|Acolopus, Analopos, Antelups, Antula, Antule, Aptalon, Aptalops, Autalops, Autula, Calepus, Calopus, Capelus, Capeluste, Entulla
An animal so wild no hunter can approach it
The antelope is so wild that hunters cannot catch it, except in one instance: When the antelope is thirsty it goes to the Euphrates River to drink, but as it plays in the thickets of hercine trees there, its horns get caught in the branches and it cannot free itself. The hunter, hearing its cries, comes and kills it.
Its horns are like saws, and with them it can cut down trees.
The antelope's two horns represent the biblical Old and New Testaments, with which people can cut themselves free of vice. People are also warned not to play in the "thickets of worldliness" where pleasure can kill body and soul.
Antelope illustrations vary considerably, depicting the animal as anything from dog-like to horse-like. They are almost always given horns; in some cases the saw-like nature of the horns is minimal, while in others it is greatly exaggerated. The antelope is almost always shown with its horns tangled in a bush or tree, usually with a man killing it with a spear or an ax. Sometimes the river the antelope is said to drink from is also shown.
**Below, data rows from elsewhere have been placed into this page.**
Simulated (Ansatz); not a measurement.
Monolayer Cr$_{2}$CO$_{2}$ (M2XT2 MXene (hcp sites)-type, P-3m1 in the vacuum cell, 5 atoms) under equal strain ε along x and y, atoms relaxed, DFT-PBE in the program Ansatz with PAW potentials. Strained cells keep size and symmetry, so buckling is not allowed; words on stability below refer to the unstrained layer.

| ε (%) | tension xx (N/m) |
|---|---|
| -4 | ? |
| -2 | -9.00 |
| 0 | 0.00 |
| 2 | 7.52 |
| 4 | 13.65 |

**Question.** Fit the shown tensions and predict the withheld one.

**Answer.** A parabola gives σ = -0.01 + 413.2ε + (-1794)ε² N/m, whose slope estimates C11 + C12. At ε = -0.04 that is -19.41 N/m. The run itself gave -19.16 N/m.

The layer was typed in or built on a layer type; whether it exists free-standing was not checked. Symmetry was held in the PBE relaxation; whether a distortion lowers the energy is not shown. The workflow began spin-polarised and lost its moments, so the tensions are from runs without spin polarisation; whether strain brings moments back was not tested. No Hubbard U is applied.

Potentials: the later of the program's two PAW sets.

The antelope was not much used in heraldry, though the antelope head alone was more common. On his badge King Henry IV used a white antelope with gold horns, tusks and hooves. Kings Henry V and VI also used the antelope. It is thought that this beast was the badge of the Bohun family in England.
The antelope of the Physiologus and the bestiaries is not the animal now called antelope. Medieval writers were unsure of its identity, hence its many names.